4. Volume and procurement of raw material: If the nature of the business is such that more
capital need to be invested on the raw materials, it requires huge capital amount. When the cost
of raw material is low, it requires small amount of working capital.
5. Manual v/s Automation: Compared to an automated business, a business where in more man
power is needed requires more working capital.
6. Need to stock up inventories: When the nature of the business requires more amount of raw
materials/stock to be maintained in inventory, it requires more working capital. If the inventory
is low, the working capital is also low.
7. Turnover of working capital: When the turn over is more, the working capital is recovered at a
faster rate from the sale of finished goods. So, it requires less working capital compared to the
business where in the turnover is less.
8. Terms of Credit: When the business has to sell the goods on credit, the investments are locked
up in the form credit with the buyers(clients or customers). Hence it requires more working
capital compared to a business that sells on cash.
Fixed Capital Requirement
Fixed capital refers to the capital that is required for meeting the permanent or long term needs
of the business. Fixed capital exists in the form of investment made in fixed assets like land,
building, plant and machinery etc.
Factors need to be considered while planning the fixed capital requirements:
The following factors should be considered while planning for the fixed capital requirements.

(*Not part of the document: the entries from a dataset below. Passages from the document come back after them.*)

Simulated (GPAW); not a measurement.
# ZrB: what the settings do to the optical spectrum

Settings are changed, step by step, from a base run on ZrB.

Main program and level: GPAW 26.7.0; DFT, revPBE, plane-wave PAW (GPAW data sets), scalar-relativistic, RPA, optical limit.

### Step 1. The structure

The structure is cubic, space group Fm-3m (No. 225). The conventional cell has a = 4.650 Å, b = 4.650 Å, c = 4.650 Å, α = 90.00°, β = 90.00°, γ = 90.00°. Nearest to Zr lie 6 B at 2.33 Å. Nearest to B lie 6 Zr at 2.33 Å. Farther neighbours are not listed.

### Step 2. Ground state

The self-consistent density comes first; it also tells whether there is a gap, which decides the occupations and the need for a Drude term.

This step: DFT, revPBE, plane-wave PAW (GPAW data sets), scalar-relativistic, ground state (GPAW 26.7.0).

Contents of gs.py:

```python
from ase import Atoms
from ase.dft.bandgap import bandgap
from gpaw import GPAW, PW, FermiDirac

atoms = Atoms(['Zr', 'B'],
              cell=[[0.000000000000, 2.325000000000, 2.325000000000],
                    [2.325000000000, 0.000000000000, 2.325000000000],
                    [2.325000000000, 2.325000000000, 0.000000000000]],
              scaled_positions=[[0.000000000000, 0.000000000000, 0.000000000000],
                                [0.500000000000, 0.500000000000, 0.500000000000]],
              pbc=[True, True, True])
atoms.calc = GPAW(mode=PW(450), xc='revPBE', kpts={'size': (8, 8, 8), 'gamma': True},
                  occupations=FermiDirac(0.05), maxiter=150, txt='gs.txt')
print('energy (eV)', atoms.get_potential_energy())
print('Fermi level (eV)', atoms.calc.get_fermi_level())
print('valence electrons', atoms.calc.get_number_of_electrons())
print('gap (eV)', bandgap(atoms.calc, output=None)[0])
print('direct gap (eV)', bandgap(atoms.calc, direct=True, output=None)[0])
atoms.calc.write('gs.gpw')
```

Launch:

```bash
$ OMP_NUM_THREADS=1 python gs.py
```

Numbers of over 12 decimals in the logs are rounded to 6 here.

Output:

1. Nature of the business: The amount of fixed capital depends on whether the business is
trading or manufacturing or service oriented.
2. Size of the business: Large business requires large fixed capital and small business
requires small fixed capital.
3. Technology used in the production: The more the sophisticated the technology, the
more the requirement for the fixed capital. On the otherhand if the business is labour
intensive, then the amount of fixed capital required might be less.
4. Range of production: If the business deals with diversified range of products (the
number of products is more), then more fixed capital is needed. On the otherhand if the
business deals with a single or less number of products, less fixed capital is needed.
5. Type of product manufactured: If the product is more complex (like a car or computer),
it requires more complicated machinery and hence more is the fixed cost. On the
otherhand, if the product manufacture is simple (like a mobile phone case), the fixed
capital required is less.
6. Method of acquisition of fixed assets: When the business decides to buy the fixed
assets, the fixed capital required is more. On the other hand, if the business decides to
hire or lease the fixed assets, the fixed capital requirement is comparatively lesser.